State Highway 1 through Kapiti is a bit of an over trafficked road, and the best thing about what follows is that there are alternative routes, such as the Kapiti Coastal Cycle Route (along Rosetta Road in Raumati, along Marine Parade through Pram Beach, through the new Kotuku Lakes to Otaihanga and over the walking/cycle swingbridge over the Waikanae River then up Paetawa Road to Peka Peka, and then you’re stuffed)
The speed limit of the traffic at this section is 80km/hr. That is just way too fast to have cars and trucks zipping over your shoulder. This morning there was even a convoy of 3 articulated log trucks. For sending 120 cut logs down a route to the port which is serviced by a railway line parallelling the road sending those 3 trucks with trailers is unforgivable. Thank goodness I wasn’t riding along the cycle lane.

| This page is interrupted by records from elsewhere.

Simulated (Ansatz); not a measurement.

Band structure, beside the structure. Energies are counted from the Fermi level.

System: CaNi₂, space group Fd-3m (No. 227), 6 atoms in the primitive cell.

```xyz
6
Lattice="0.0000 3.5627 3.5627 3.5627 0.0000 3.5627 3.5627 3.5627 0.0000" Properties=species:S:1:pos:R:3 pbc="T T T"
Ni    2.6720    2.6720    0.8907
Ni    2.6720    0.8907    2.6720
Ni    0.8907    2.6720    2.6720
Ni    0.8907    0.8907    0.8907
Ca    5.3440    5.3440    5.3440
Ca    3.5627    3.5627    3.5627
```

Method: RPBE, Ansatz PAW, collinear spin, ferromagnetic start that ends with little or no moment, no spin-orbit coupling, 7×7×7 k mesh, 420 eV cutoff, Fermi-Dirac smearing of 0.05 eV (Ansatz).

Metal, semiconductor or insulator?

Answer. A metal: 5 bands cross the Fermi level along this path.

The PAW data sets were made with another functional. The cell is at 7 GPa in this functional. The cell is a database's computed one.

Then the routes are only partially marked in the green paint, for a few tens of metres and then they run out of green paint.
At the northern end of the painted path near Otaihanga Road it finishes at a narrow 100km/hr section of highway.
At the southern end of the marked cycle lane it is painted to follow SH1 crossing traffic going straight onto Ruahine Street, and if you got past that then you could expect to die when the painted green lane takes you to the railway overbridge, presuming you miss the abrupt green-painted 90 degree turn to go down Hinemoa Street.
Or you could take this confusing marked bicycle exit (near where the green of the top photo stops), but by the end of the off ramp at the Stop sign the highway engineers even forgot it was a cycle lane. So don’t expect to know where to go next.
These marked bicycle lanes were ill-thought out and are going to lead to the death of cyclists. Whoever thought that cycle lanes go on the side of 80 km/hr roads needs to ride a bike and learn something about being shit-scared by the traffic.
With all the current hoo-haa about National Cycleways and Kapiti roading submissions and the NZTA promising to look at cycle options from Wellington to Levin as well as the super-dooper highways, you’d think something good will come of it, but the NZTA came up with these token bike lanes. We need cycle paths linking towns (or at least bridging the gaps between quiet rural roads between the towns), not cycle lanes on the sides of busy highways. If you wouldn’t trust the safety of a 10 year old on their bike on your cycle infrastructure, then it’s not cycle infrastructure at all.